A Unified Algebraic Framework for Subspace Pruning in Koopman Operator Approximation via Principal Vectors

TL;DR

This paper introduces an algebraic framework for subspace pruning in Koopman operator approximation, improving accuracy and scalability by leveraging principal vectors and efficient numerical updates.

Contribution

It presents a unified algebraic approach to subspace pruning, establishing equivalence with existing methods and enhancing computational efficiency.

Findings

The framework effectively minimizes subspace approximation errors.

The numerical scheme reduces computational complexity significantly.

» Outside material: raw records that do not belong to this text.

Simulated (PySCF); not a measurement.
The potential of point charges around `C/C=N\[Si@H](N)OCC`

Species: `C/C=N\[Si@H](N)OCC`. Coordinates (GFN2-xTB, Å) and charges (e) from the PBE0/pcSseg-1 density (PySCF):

Numerical simulations demonstrate the approach's effectiveness.

Abstract

Finite-dimensional approximations of the Koopman operator rely critically on identifying nearly invariant subspaces. This invariance proximity can be rigorously quantified via the principal angles between a candidate subspace and its image under the operator. To systematically minimize this error, we propose an algebraic framework for subspace pruning utilizing principal vectors. We establish the equivalence of this approach to existing consistency-based methods while providing a foundation for broader generalizations. To ensure scalability, we introduce an efficient numerical update scheme based on rank-one modifications, reducing the computational complexity of tracking principal angles by an order of magnitude. Finally, we demonstrate the effectiveness of our framework through numerical simulations.